A/B Test Sample Size Calculator

A/B testing is fundamental to data-driven decision making, but running an underpowered test wastes resources and risks false conclusions. This calculator determines the exact number of visitors you need in each test group to detect a meaningful difference with statistical confidence. By inputting your baseline conversion rate, desired lift, and power requirements, you'll get precise sample size recommendations that balance statistical rigor with practical feasibility. Whether you're optimizing landing pages, email campaigns, or product features, understanding sample size requirements ensures your experiments deliver reliable insights.

How it works

The calculator uses the two-proportion z-test framework, converting conversion rates into effect sizes using Cohen's h statistic. This approach accounts for the non-normal distribution of proportion data. The formula integrates critical values from the standard normal distribution for both Type I error (alpha) and Type II error (beta). For multi-group tests, the calculation adjusts sample size requirements upward to maintain power across multiple comparisons. The significance level determines how confidently you reject the null hypothesis, with 0.05 (95% confidence) being industry standard. Statistical power represents your probability of detecting the true effect if it exists, typically set at 80% or 90%. The minimum detectable effect reflects the smallest practical improvement worth detecting given your business context.

Formula

n = (Z_α + Z_β)² × p(1-p) / h² × k / (k-1), where h = 2 × arcsin(√p₁) - 2 × arcsin(√p₀)

n = sample size per group, Z_α and Z_β are critical values for significance and power, p is average conversion rate, h is Cohen's h effect size for proportions, k is number of groups

💡

Worked example

An e-commerce site sees 5% conversion on its current checkout flow. Product managers want to test a new single-page checkout, requiring 80% power to detect a 20% relative lift to a 6% conversion rate. With standard 95% confidence (5% significance), the calculator returns 1,556 visitors per group, or 3,112 total. This means the site needs roughly 1,556 conversions from each variant to distinguish whether the new checkout genuinely outperforms the original.

Why Sample Size Matters in A/B Testing

Running an A/B test without sufficient sample size is like checking weather with a broken thermometer. Undersized samples lead to high variance in results, making it difficult to distinguish signal from noise. You risk Type II errors, concluding no difference exists when a true effect does, resulting in missed opportunities. Conversely, over-large samples waste traffic and time. The sweet spot maximizes statistical power while respecting practical constraints. Professional data teams calculate required sample size before launching tests, ensuring decisions rest on solid evidence rather than random fluctuation. This upfront investment in planning saves money by eliminating underpowered experiments and false discoveries.

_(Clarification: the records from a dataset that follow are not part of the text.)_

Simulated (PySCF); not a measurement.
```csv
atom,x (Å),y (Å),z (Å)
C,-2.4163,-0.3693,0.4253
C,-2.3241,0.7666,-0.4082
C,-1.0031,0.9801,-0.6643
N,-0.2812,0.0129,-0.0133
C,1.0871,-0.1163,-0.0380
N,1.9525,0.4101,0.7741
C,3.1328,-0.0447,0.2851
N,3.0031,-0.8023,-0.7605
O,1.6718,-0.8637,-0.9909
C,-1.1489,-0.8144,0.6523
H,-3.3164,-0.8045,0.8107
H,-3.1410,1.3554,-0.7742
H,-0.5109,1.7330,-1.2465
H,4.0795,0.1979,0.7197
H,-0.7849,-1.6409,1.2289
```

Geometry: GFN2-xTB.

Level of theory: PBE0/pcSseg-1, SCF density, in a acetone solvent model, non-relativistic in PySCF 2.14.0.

Understanding Statistical Significance and Power

Statistical significance (alpha) measures the risk of falsely rejecting the null hypothesis when no true difference exists—this is Type I error. Setting alpha to 0.05 means accepting a 5% chance of calling a random fluctuation significant. Statistical power (1-beta) measures your ability to detect a true effect when it exists, with 80% being a common minimum. These two parameters control your false discovery and false negative rates. Higher power requires larger samples, more observations necessary to reliably detect true effects. The trade-off between alpha and power reflects your tolerance for different error types. Conservative industries might demand 90% power, while experimental startups may accept 70% to move faster.

Interpreting Effect Size and Practical Significance

Effect size quantifies the magnitude of difference between variants, independent of sample size. Cohen's h converts proportion differences into a standardized metric: effect size 0.2 is small, 0.5 medium, 0.8 large. Larger effects require smaller samples to detect with confidence. Practical significance differs from statistical significance—a 0.1% conversion improvement might be statistically significant with huge samples but commercially irrelevant. Define your minimum detectable effect based on business impact: what lift justifies implementation costs? If your profit margin is 20%, a 1% conversion lift might be worthwhile; if 2%, you'd need 2%+ lifts. Balancing statistical power with practical significance prevents wasting resources on statistically valid but business-irrelevant improvements.

Multi-Group and Multivariate Testing

The calculator supports testing multiple variants simultaneously. A/B testing compares two groups; A/B/C testing adds a third. Multivariate testing explores combinations of factors. As group count increases, required sample size grows to maintain power across all comparisons. This accounts for multiple comparison problems: with more groups, random chance produces more spurious significant results. A/B/C/D testing requires roughly 2x the sample of A/B testing to achieve equivalent power. Many practitioners start with two-group tests for speed and clarity, then layer multivariate experiments once foundational insights solidify. Budget tests strategically to balance exploration speed against statistical rigor.

Practical Implementation and Time Horizons

Sample size calculations determine visitor requirements, but actual test duration depends on traffic volume and seasonal patterns. A website attracting 10,000 daily visitors needs 3,112 total sample size across roughly 5 hours; a low-traffic site might need 2-3 weeks. Account for traffic seasonality and day-of-week effects that introduce bias. Run tests for at least 1-2 business cycles to capture natural variation. Avoid 'peeking' at results mid-test, as this inflates false positive rates. Document baseline metrics, expected effect, and sample size targets before launching. After reaching the calculated sample size, analyze results, but resist the urge to extend if results approach significance—this introduces bias favoring borderline results over truly strong effects.

Frequently asked questions

What conversion rate baseline should I use?

Use your historical average for the metric you're testing. If new, benchmark against competitors or industry data. Be conservative if uncertain—using lower baselines increases required sample size, providing margin of safety. Update baselines periodically as your product evolves.

What's a realistic minimum detectable effect?

Define lift based on business impact and cost. E-commerce sites often target 5-20% relative lifts; SaaS platforms might target 10-30%. Specify relative lift (percentage improvement) rather than absolute points. A 5% baseline becoming 5.5% is 10% relative lift. Discuss with stakeholders to set realistic, actionable targets.

Why does significance level matter?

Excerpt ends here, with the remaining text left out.